What a Rainy-Day Fund Is for...
Can I change Matthew Yglesias's degree from "philosophy" to "economics"?
Matthew Yglesias: What to Do With a Surplus: When thinking about neo-Hooverite thinking in modern macroeconomics it’s striking to me how much anti-stimulus sentiment seems to appeal to a kind of lazy moralism about debt. There’s a sense that going into debt is irresponsible, that irresponsible behavior led to the crisis, so more government borrowing can only make things worse. Michael Boldrin says “People are worried about the future and are sensibly reducing their spending. Does this imply the government should step in and do the spending for them? Put that way, the idea seems like a non-starter.”

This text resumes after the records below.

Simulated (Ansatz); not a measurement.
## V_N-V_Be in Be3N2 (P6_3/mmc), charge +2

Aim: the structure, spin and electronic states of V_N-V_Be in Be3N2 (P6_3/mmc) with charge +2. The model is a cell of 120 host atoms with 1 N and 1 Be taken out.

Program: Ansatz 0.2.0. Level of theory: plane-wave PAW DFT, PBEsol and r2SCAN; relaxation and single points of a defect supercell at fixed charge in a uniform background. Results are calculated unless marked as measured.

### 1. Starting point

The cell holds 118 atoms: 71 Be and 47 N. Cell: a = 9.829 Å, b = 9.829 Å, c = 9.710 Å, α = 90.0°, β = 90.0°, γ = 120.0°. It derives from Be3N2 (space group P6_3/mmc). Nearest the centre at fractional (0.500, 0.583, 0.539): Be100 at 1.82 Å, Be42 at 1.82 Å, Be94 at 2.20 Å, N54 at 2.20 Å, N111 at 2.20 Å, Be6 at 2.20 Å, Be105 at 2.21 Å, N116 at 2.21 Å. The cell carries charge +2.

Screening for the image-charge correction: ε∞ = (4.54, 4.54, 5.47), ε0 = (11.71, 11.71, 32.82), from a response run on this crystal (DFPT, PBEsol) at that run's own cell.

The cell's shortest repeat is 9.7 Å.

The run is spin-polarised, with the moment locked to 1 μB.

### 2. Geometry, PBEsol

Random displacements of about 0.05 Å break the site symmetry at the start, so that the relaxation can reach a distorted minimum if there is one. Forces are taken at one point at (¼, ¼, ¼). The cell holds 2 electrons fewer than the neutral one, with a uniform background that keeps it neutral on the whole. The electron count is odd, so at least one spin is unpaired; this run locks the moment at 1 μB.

But wouldn’t it “seem” like much less of a “non-starter” if the United States were China or Norway and had spent the previous decade running budget surpluses and racking up some stockpile of cash? Imagine if a recession struck, with tons of people thrown out of jobs, and the US government was sitting there on a giant rainy day fund. At the same time, thanks to the recession tax revenues are down. But federal spending on certain mandatory social welfare programs goes up. Fortunately, the giant rainy day fund is more than ample to cover the ensuing deficit. Would it really seem like a non-starter to spend down the rainy day fund in order to cover the gap? I don’t think it would. On the contrary, what would look like a non-starter would be not paying people the benefits promised in legislation. What would look like a non-starter would be raising taxes in the middle of a recession when the government was already sitting on a pile of money....
[I]n economic terms, there’s really very little difference between spending down a reserve of accumulated cash and in taking advantage of an opportunity to borrow at an extremely low interest rate. If the quantity of the borrowing becomes so large that it’s driving up interest rates, then the situation really is different. But I think all stimulus advocates acknowledge that. And if interest rates aren’t moving, then nothing magical happens when the rainy day fund goes from $5 to $-5 and nothing about the lack of fiscal prudence of the Bush administration changes the fact that it would be perverse for the federal government to respond to a recession with pro-cyclical fiscal policies.